Uniper SE’s labor representatives are ramping up the pressure on the German government to decide against an outright sale and instead list the utility on the stock market.
“We understand that there are again candidates expressing interest in a takeover of Uniper,” Harald Seegatz, head of Uniper’s workers council, told Bloomberg News in an emailed statement. “We consider any further takeover attempt a hostile act against the interests of employees and unions, which we will vehemently oppose.”
Uniper, once Germany’s largest importer of Russian gas, was nationalized at the height of Europe’s energy crisis after Moscow halted pipeline supplies. The former government began the process of paring its stake in the company last year, stating a sale via the capital market was its preferred option while also examining off-market alternatives. Under European Union law, the state must reduce its stake to no more than 25 percent plus one share by the end of 2028.

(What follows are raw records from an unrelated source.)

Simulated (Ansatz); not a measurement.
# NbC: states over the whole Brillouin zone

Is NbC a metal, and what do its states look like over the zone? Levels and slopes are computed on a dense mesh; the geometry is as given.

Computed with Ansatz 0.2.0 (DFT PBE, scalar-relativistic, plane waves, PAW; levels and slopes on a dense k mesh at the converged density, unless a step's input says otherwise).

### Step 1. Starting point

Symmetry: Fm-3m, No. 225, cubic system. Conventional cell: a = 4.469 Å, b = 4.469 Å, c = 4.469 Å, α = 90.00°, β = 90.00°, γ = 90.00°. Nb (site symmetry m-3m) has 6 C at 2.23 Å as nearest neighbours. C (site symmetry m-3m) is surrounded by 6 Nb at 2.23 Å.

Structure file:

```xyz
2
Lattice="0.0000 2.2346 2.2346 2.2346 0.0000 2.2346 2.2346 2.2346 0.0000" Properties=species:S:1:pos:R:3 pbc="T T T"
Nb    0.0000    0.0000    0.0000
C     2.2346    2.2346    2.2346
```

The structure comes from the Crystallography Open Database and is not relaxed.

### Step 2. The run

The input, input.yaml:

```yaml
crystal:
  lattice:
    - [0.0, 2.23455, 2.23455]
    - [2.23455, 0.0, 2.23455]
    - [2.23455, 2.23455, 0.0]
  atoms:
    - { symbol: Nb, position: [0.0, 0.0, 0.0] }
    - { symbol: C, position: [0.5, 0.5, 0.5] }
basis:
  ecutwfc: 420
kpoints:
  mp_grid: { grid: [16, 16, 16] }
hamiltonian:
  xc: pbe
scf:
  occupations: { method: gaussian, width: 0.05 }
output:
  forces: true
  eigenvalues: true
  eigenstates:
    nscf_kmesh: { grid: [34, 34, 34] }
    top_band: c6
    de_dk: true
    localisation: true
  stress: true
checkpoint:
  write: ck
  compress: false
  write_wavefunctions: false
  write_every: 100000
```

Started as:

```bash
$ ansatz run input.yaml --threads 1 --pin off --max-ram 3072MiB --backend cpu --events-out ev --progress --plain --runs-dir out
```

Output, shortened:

Seegatz added Germany’s government should have a strong interest in ruling out a hostile takeover against the explicit wishes of the employees from the outset. “We are firmly convinced that an IPO, with the federal government retaining a remaining 25 percent stake, is the right way to safeguard the interests of the Federal Republic, the employees and all other stakeholders.”
His remarks come after the workers council and influential trade unions Verdi and IGBCE last month sent a joint letter to several German ministers voicing opposition to a potential sale.
Uniper declined to comment on the statement.